My exclusive interview with Seattle’s hottest Independent Artist – RONNUE

Seattle-based singer and songwriter Ronnue has been writing and producing music since he was a mere twelve years old. An unpredictable and at times challenging life eventually brought him into the studio environment, a second home of sorts, and in 2019, he exploded out of relative obscurity to become one of the most talked-about indie artists in his scene. The buzz came largely on the strength of his Indieshark Album of the Year Award-winning LP Introduction 2 Retro-Funk, which spawned a pair of singles in “Something About U” and “Be Your Freak” that have generated continued chart success and critical accolades for his brand since the start of 2020.

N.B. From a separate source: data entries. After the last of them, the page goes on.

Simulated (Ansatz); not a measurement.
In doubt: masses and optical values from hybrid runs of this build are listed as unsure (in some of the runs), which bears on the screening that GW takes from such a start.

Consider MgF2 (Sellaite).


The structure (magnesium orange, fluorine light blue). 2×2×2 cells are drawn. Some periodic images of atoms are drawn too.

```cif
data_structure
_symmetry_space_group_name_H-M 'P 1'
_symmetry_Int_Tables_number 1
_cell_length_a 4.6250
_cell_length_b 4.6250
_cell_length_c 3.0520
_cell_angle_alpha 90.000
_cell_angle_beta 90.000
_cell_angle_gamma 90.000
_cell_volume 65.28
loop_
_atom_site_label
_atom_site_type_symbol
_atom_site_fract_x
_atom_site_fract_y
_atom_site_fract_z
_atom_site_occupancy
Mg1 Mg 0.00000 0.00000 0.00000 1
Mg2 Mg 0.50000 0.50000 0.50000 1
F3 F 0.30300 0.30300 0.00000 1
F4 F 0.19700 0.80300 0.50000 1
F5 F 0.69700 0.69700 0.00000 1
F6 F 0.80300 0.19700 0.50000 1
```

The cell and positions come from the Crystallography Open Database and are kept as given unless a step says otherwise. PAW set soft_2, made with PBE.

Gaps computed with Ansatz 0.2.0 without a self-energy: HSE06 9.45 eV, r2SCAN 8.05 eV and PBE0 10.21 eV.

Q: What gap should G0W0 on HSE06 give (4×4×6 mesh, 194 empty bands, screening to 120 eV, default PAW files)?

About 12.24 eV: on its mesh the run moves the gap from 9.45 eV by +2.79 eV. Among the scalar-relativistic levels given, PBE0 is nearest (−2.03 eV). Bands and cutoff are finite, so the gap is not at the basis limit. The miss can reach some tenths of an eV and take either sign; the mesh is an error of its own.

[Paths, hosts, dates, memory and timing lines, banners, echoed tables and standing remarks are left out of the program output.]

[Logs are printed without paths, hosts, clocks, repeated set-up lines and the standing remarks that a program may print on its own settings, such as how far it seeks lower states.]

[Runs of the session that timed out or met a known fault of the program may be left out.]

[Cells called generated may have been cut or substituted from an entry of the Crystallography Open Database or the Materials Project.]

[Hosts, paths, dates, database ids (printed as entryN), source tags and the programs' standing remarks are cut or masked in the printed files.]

Ronnue is an artist who, by his own admission, refuses to be defined by genre parameters – in fact, he’s gone out of his way to distinguish his sound as being as independent from mainstream labels as possible. Remixes of his sleeper-hit single “Be Your Freak” have drawn influence from New Orleans bounce music, cerebral west coast house beats and eclectic modern R&B, and with his next album rumored to be a more pop-influenced affair, one can’t help but wonder what sort of sonic indulgences this acclaimed player has in store for us next. Having come to know Ronnue’s vibrant collection of versatile harmonies quite well in the past year, I was more than pleased at the opportunity to sit down with him in Seattle for a discussion on what his past, present and future artistry is going to look and sound like just recently.

Below, you’ll find the exclusive interview I conducted with him – which, in all honesty, felt more like a conversation with a fellow music enthusiast than it did anything else. – Cyrus Rhodes

2019 has been a marquee year for you. So what lies ahead in 2020?  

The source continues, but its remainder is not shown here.